Think about the last local TV news report you saw. Do you remember the flurry of dizzying statistics or the strong, emotional narrative? Chip and Dan Heath make a compelling case for the power of storytelling in their book "Made to Stick."

Chip, who teaches at Stanford University, carries out a regular exercise in his classes in which he divides students into groups and provides them with statistics about crime trends. Half the students make a one-minute presentation that nonviolent crime is a serious problem while their classmates argue the opposite.

Once the presentations are complete, Chip shows the students a short video to distract them. After the video is done, he suddenly asks the students to write down everything they remember from the presentations. Even though only a few minutes have passed, most students struggle to recall any statistics. Instead, they focus on the handful of emotional stories shared by their fellow students.

Despite our natural preference for stories, countless sales teams try to woo clients with numbers and product features. Customers want skilled communicators who can articulate the need for a product, but they often get statistics absent of any emotional attachment. By reinforcing a strong relationship between products and people, sales professionals can regain their focus and break free from an unnecessary reliance on data.

Ultimately, a story will showcase value far better than raw, numerically driven information. Storytelling has become a lost art in the sales world, but like buried treasure, lost gems can be found again by those willing to do some digging.

The bard of the boardroom
Even if you have never considered yourself a skilled storyteller, you can build your sales acumen by applying four strategies:

1. Make your solution a lead player in the conversation.
Conversations turn the sales process into interpersonal experiences. Apple uses advertisements — and regular keynote events — to showcase people using its products as opposed to hammering audiences with tech specs. As a result, the brand evokes an emotional response based on a consistent story: Life is better with Apple products.

How can you become the Apple of your industry? Rather than force your products on prospects, find ways to weave the solution into a narrative. No one buys an air conditioner based on the calibration of its mechanics; people simply want access to cool, regulated air.
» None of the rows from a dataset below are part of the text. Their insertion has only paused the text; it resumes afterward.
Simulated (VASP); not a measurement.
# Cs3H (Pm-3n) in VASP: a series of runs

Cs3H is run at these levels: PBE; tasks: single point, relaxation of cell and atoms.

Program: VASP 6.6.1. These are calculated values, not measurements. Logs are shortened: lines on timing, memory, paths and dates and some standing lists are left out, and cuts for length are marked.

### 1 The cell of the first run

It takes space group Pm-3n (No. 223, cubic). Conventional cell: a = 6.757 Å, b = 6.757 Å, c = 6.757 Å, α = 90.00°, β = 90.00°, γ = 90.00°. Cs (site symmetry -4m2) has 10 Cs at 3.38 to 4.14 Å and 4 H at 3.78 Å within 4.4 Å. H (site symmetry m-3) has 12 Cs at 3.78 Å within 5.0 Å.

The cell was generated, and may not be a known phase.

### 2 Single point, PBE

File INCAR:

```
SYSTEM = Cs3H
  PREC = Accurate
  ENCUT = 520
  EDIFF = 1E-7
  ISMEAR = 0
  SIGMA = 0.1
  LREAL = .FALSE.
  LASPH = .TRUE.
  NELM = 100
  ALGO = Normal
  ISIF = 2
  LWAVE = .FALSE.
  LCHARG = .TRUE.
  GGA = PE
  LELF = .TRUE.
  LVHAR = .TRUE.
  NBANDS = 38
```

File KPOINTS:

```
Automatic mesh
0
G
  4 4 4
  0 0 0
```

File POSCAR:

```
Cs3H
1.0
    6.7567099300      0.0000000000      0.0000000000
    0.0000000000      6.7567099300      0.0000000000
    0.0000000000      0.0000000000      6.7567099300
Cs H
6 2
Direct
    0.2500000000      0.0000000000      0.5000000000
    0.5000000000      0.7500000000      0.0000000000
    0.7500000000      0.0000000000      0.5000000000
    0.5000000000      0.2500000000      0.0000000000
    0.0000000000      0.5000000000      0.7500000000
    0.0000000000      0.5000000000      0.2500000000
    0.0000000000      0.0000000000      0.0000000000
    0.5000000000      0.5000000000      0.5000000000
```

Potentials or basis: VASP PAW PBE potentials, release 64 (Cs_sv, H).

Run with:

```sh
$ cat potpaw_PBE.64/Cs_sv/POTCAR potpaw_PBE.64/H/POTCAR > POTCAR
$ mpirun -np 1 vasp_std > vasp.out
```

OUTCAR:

Show instead of tell, using vibrant words and authentic language to help audiences understand what your products do for people. Make the story come to life, and encourage listeners to feel a connection with what you are selling.

2. Keep your stories consistent.
Your stories should be consistent with your brand message and drive home the same value proposition with consistency. Starbucks provides a great example of this concept in action. The coffee behemoth offers the same ambiance whether you are in Fort Lauderdale or Fort Worth, and that atmosphere aligns with the core beliefs of the company.

Sales teams should resist weaving narratives on the fly; each story should feed into the overarching brand narrative of your company. If I head to your website, I should see how the story you just told me about your product fits into the bigger picture. The same should be true if I visit your social media pages. A disjointed, broken message confuses customers.

3. Be sincere in your customer interactions.
One hurdle of using storytelling during the sales process is the challenge of not sounding canned and rehearsed. Remember that you need to be genuine when you interact with customers. Ditch the normal formalities, and let your audience or your customers set the tone for how you speak. 

One of our clients is a national leader in the automotive services industry. Stuffy and starched storytelling does not work for this client, so we have helped the company adopt a conversational brand narrative. This strategy has helped our client achieve double-digit growth on its social media pages.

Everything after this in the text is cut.